The country which possess independent, impartial and efficient institutions is a politically developed country. Unfortunately this thesis is under stress and its major blow has just come when Election Commissioner Ashok Lavasa has stated that his minority views were not recorded on violations of moral code of conduct. Election Commission has been criticized by opposition parties and analysts that it is giving advantage to PM on the issue of violation of moral code of conduct.
The timing is highly relevant; the complaint of Ashok Lavasa has come when election process has reached to last phase. Thus he averted absolute wiping of credibility of the commission.
Election Commissioner Ashok Lavasa wrote a letter to CEC stating his displeasure on the way the decision making process was implemented in the Commission. According the NDTV he wrote ‘It appears futile for me to participate in the deliberations of the commission until its lawful functioning is restored in terms of including the minority decisions recorded by me.’
The response by Chief Election Commissioner is wrapped in the legal clothing which is a technical in nature that ‘only minority views in quasi-judicial proceedings can be recorded in the orders and the decisions on poll code complaints are not quasi-judicial proceedings, so minority views need not be recorded.’ This explanation falls short of the acceptance at the level of common citizens of India.
Election Commission under article 324 is to conduct election in independent manner but in this 17th General elections the perception has gained a solid ground that the commission is helping the ruling party.
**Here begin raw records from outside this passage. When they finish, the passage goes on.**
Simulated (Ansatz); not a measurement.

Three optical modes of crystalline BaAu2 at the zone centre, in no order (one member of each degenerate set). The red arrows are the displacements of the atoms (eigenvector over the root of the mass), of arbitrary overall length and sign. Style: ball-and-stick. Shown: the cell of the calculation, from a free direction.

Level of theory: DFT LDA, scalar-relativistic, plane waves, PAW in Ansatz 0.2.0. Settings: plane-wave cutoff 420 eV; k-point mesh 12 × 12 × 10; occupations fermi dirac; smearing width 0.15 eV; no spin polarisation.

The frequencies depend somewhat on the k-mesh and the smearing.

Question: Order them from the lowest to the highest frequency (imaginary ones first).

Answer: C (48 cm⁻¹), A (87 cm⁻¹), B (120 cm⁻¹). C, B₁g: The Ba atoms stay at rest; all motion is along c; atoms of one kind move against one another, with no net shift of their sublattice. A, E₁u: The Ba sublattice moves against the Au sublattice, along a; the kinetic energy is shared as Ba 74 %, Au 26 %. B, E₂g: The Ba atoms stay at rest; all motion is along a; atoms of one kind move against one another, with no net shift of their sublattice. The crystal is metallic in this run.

The way the PM was not placed under any restriction and no transparency was followed which raised the doubts among all concerned. It was never revealed what was the nature and content of discussion within the commission about the violation of code of conduct on any issue. The perception emerged that commission was working according to the wishes of the ruling party.
This perception is killing the sanctity of the election process. Now the revelations by Ashok Lavasa has raised finger on the working of the commission.
The revealing point is that there is no decided system of the appointment of the Chief Election Commissioner. This issue has been raised at several fora including Supreme Court, but so far a fair appointment system is lacking. Thus ruling party has exclusive authority on the appointment and often the loyalists gain the top position because no clarity exist on the appointment qualifications etc.; removal of CEC is made like the impeachment of SC judge but Election Commissioners can be removed by President on the recommendations of the CEC. This places the Commissioners at the lower level and they are bound to follow the dictates if they have to secure their positions. Ashok Lavasa should be praised that he fearlessly brought the inner turmoil taking place inside the august office though decline of this institution is quick and steep.
Its burden lies on CEC as head of the commission. Why did he allow to develop such perception? Why was there no transparency in complex cases? Why the point of view of one member was not recorded? These questions will haunt to all Indian citizens as long the confidence of common people is not restored in the Commission.
The hate speeches, low level of communication and decline of EC are three major but negative features of the ongoing election process. A sad feeling on the decline of Indian democracy to which failing leaderships at institutional level has contributed immensely.
The immediate need is to bring back the credibility of the Election Commission. Dr. Ambedkar in the Constituent assembly stated that ‘the whole of the election machinery should be in the hands of a Central Election Commission which alone would be entitled to issue directives to returning officers, polling officers and others engaged in the preparation and revision of electoral rolls so that no injustice may be done to any citizen in India, who under this Constitution is entitled to be brought on the electoral rolls. That alone is, of I may say so, a radical and fundamental departure from the existing provisions of the Draft Constitution.’ Assembly made CEC so much powerful to safeguard the interests of the people of India not the interests of any political party. This needs deep introspection by the people at every level of election system.